Vernon Cook | |
State House: | Ohio |
State: | Ohio |
District: | 43rd |
Term: | January 3, 1973 - November 23, 1987 |
Preceded: | Morris Boyd |
Succeeded: | Wayne Jones |
Party: | Democrat |
Birth Date: | 10 July 1927 |
Birth Place: | Kent, Ohio |
Death Place: | Cuyahoga Falls, Ohio |
Alma Mater: | Ohio State University |
Vernon Floyd Cook (July 10, 1927 – November 23, 1987) is a former member of the Ohio House of Representatives.[1] and former faculty member of the University of Akron Political Science Department.
Cook was the first Director of the Ray C. Bliss Institute of Applied Politics.
He was a cousin of former U.S. Representative Robert E. Cook.
Cook was born in Kent, Ohio. He left high school in 1944 to enlist in the United States Army Air Corps, and served as a cryptographer for the 231st AAF BU. He was stationed in Alamogordo, New Mexico, England, and Germany as part of Operation Paperclip.
After his discharge from active duty, Cook served in the United States Army Reserve and obtained the rank of captain. His reserve duties included teaching cryptographic and interrogation techniques at Fort George G. Meade.
He married Sharen Louise Mills from Fort Lauderdale, Florida.[2]
Cook graduated with a Bachelor of Arts degree from Ohio State University in 1951. He also attended Miami University and completed the classwork required for a doctorate, but never his dissertation.
He was posthumously awarded an honorary Ph.D. from the University of Akron in 1988.
Cook was an assistant professor of political science at Ohio Wesleyan University and Case Western Reserve University before becoming an associate professor at the University of Akron in 1965. He continued in that position after being elected to public office, until his death in 1987.
Cook was first elected to the Ohio House of Representatives in 1972. In 1979, he was made Assistant Majority Floor Leader. He served on the Finance and Appropriations committee, the Ethics and Standards committee, the Rules committee and was chair of the Joint Committee on Agency Rule Review.

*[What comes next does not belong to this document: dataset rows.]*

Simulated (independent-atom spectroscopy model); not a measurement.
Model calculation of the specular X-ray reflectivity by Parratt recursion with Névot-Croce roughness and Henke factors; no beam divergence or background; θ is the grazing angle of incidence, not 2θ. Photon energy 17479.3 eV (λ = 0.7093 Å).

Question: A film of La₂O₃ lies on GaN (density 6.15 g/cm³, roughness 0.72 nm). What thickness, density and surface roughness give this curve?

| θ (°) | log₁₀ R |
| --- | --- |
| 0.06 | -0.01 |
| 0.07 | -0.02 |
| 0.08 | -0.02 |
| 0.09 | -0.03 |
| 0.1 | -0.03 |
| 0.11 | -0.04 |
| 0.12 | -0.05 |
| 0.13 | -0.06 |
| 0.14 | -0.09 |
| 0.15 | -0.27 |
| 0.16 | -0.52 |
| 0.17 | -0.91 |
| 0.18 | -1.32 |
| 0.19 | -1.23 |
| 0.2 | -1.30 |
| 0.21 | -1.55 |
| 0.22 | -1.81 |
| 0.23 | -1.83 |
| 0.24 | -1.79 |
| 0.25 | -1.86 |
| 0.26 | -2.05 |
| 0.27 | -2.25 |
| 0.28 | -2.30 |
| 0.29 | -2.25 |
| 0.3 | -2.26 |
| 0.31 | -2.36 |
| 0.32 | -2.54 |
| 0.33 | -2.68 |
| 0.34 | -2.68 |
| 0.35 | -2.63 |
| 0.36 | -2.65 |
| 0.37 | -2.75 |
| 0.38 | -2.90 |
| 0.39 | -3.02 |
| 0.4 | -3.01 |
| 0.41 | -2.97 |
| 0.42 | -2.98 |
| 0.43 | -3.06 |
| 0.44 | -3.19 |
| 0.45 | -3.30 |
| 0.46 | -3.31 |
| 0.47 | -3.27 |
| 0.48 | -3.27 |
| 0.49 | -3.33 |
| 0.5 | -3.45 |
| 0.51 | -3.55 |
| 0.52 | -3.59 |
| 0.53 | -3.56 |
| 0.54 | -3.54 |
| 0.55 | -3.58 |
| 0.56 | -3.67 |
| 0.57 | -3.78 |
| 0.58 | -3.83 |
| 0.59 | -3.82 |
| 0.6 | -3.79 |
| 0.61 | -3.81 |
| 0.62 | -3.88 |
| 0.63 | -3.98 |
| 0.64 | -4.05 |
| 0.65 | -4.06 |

In 1987, Cook was made the first director of the Ray C. Bliss Institute of Applied Politics at the University of Akron. Although Cook had been Ray C. Bliss's choice, Cook's appointment was controversial.
Despite some partisan wrangling, Cook was eventually given the post.
An internship named for Cook provides students with the practical experience in politics.